How to Start Intel Hardware-assisted Virtualization (hypervisor) on Linux to Speed-up Intel Android x86 Gingerbread Emulator

The Intel Hardware Accelerated Execution Manager (Intel® HAXM) is a hardware-assisted virtualization engine (hypervisor) that uses Intel Virtualization Technology (VT) to speed up Android app emulation on a host machine. In combination with Android x86 emulator images provided by Intel and the official Android SDK Manager, HAXM allows for faster Android emulation on Intel VT enabled systems. HAXM for both Windows and IOS are available now.

Since Google mainly support Android build on Linux platform (with Ubuntu 64-bit OS as top Linux platform, and IOS as 2nd), and a lot of Android Developers are using AVD on Eclipse hosted by a Linux system, it is very critical that Android developers take advantage of Intel hardware-assisted KVM virtualization for Linux just like HAXM for Windows and IOS.

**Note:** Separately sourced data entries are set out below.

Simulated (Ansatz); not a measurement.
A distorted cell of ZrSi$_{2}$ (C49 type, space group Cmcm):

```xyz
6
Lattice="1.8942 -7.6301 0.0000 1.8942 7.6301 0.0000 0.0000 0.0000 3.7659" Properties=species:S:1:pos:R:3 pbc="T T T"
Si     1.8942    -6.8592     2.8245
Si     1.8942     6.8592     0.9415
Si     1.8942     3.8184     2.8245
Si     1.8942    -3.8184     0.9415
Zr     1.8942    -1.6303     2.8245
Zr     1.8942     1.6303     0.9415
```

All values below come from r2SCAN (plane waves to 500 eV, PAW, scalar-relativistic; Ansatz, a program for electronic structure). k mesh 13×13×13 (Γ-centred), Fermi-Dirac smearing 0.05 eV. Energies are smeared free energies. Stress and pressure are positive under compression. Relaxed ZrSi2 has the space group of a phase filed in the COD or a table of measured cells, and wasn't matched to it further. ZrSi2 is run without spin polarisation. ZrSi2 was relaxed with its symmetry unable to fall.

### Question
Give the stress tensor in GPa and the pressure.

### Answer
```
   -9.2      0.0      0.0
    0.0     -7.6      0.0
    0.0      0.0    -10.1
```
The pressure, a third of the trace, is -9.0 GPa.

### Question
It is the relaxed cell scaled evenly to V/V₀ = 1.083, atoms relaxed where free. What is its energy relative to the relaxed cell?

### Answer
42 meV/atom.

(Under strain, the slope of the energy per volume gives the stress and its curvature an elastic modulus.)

Below are the quick step-by-step's on how to install, enable KVM  on Ubuntu host platform and  start Intel Android x86 Gingerbread emulator with Intel hardware-assisted virtualization (hypervisor). The result is very pleasing and AVD runs significantly faster and smoother than without hypervisor

KVM Installation

I referred the instructions from Ubuntu community documentation page. to get KVM installed.To see if your processor supports hardware virtualization, you can review the output from this command:

$ egrep -c '(vmx|svm)' /proc/cpuinfo

I got 64. If 0 it means that your CPU doesn't support hardware virtualization.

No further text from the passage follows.